School year, alternate weeks, holidays
The school year is the time frame within which timetables run. It raises three structuring questions: when the year starts and ends, when the holidays are, and — if the institution uses alternate weeks — how their alternation aligns with this calendar. It is also called the academic calendar.
School year and boundaries
A school year has a start date and an end date. Over this range, the weeks are numbered. Publishing a timetable applies to a subset or all of these weeks. A calendar-type timetable can even be published over a period longer than the school year (typically an 18-month EMBA), but only the dates declared on the school years are taken into account.
Without an active school year, Omniscol does not deploy the daily modules (timetable, dashboard, absences) — it is a prerequisite. See School year and holidays.
School years cannot share dates. Usually, a holiday period separates them, but they can perfectly well run back to back. Some training institutions are not bound to an academic cycle: the school year is then simply the calendar year, from January 1 to December 31.
Holidays
Holidays are inactive date ranges: no lessons, no events, no hour counting. Two sources:
- Common holidays — taken from the country's official calendar (All Saints', Christmas, winter, spring). Omniscol can suggest them based on the configured country; you choose which ones to import.
- Specific holidays — unique to the institution (staff training day, exams, local bridge day). You add them by hand.
Both types combine without distinction. However, holidays are global to the whole institution. If only some classes are concerned, use a class absence, or a class unavailability period (potentially reusable across several classes, for example classes that are abroad).
Alternate weeks (A/B and beyond)
Some schools have courses that run only every other week (or even less often): PE as a double lesson, homeroom on alternate weeks, options. Omniscol handles this by counting the weeks: the weeks of the year are not labeled, they are counted continuously. Each course runs on its own cycle — every other week (A/B), one week in three (A/B/C), and so on. The same time slot then hosts different lessons depending on the week's rank in the cycle, for example one lesson on odd weeks and another on even weeks, on the same day and at the same time. Since the computation is dynamic, A/B courses and A/B/C courses can coexist in the same class.

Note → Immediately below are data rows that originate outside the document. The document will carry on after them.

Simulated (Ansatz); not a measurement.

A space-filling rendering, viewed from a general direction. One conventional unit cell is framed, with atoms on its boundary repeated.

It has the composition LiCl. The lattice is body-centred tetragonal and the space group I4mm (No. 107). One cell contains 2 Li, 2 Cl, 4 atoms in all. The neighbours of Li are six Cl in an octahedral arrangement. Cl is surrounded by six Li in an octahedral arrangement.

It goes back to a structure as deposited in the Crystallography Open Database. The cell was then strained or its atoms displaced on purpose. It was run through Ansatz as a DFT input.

The activation of alternate weeks and the display format of
the alternation (A/B, 1/2…) are set in the
general settings. The school
year screen is then used to force, on the timeline,
the points where the count restarts at week A — for example to
resume cleanly after holidays; to stay readable, the timeline
only displays the alternation as A/B. To declare alternate lessons
on a time slot, see Complex lessons.
Several years in parallel
Omniscol manages several school years in parallel in the same account: for example the current year 2026-2027 and the next year 2027-2028 in preparation. The notion of the current school year determines what users see day to day; the others remain accessible for administrative management / viewing.